I often seek help from the DIY guys when I come across things that I don't know. I've not been doing this very long and those guys are just phenomenal when it comes to their knowledge on the subject. I read some of their elaborate responses to difficult things sometimes and it blows my mind.
When I get a new Guitar Center magazine or Musician's Friend magazine and see a new pedal brand show up that's not a large company - it inspires me to keep pushing and hope that I can someday get to that level.
I had started out using a different name for the business; but later realized that someone else in another country was using the same name; so I changed mine since I was the newer guy. I wanted something short and easy to remember since having a short URL in the online world is always better than a long URL.
Basically it breaks down like this:
- R: from Rodgers; my last name
- 3: My full name includes a suffix of 'III' since my father and grandfather share the same name. Written here as a number 3 instead of the roman numerals for simplicity.
Then you just tack on FX after that which stands for 'Effects'
So, technically, it's R3 Effects, but that doesn't work as well as R3FX for keeping it short, so I went with R3FX.
What sets R3FX apart from other builders?
I am a guitarist that plays in live bands and records quite a bit - so I like to think of pedals more in terms of how they can be useful in those sorts of settings. Crazy effects and tones are so sparingly used that I don't dedicate a lot of time to that sort of thing. Overall tone is where my interest lies. I don't use a lot of 'effects' when I play live, so developing a ton of different modulation pedals and crazy effects doesn't really appeal to me that much.

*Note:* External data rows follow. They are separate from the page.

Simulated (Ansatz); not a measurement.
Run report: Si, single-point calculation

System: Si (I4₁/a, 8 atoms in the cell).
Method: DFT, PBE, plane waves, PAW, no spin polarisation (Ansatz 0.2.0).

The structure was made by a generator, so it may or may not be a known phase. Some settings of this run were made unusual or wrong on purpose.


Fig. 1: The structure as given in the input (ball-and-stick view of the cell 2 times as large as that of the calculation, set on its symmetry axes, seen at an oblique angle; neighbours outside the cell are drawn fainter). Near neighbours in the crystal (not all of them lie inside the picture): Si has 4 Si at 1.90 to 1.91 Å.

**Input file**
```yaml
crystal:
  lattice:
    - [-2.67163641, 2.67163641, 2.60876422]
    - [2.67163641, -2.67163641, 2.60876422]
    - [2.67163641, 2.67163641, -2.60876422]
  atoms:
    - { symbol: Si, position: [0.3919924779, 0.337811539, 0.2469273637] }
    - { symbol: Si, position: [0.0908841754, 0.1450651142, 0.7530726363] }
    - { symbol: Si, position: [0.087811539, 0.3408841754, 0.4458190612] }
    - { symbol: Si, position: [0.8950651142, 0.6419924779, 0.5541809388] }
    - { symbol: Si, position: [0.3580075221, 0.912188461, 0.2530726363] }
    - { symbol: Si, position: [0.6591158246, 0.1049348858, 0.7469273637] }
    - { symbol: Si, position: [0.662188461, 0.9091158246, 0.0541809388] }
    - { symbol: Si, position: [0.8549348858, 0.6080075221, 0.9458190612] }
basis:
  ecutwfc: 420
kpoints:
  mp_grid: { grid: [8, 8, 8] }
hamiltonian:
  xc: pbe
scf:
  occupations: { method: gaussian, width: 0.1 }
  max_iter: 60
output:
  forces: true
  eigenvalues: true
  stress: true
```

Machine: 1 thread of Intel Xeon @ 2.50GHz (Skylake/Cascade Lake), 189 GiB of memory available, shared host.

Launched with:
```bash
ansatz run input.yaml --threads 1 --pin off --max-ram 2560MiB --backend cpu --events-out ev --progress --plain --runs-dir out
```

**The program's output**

I like pedals that have a more contemporary look; with a color scheme that's not too wild and a layout that focuses on function. Wild paint schemes are not my cut of tea. There's a market for that and it usually adds a lot to the cost of the unit. I try to keep my prices reasonable and that isn't feasible to get into when I have so many other things that I'd rather focus on.
Some ideas are born from a need that I have as a guitarist; some are born from seeing what others are doing and putting my own spin on things. Changes to existing ideas can also be very rewarding - I know there have been many times where I've purchased pedals and wanted them to have a little more this or that and the tone control be a little darker or brighter... I try to take those ideas and expand on them to get where I would want them to be. Almost all of my work starts on a breadboard but I also have taken previous designs and concepts and tweaked them to my liking. There are a million companies building tube screamer variants, what can I do that is a little different than the other guy? That's how I like to look at it. I have a couple dozen ideas that are in various stages of development around the shop - some have been sitting for a couple years, some come together much quicker.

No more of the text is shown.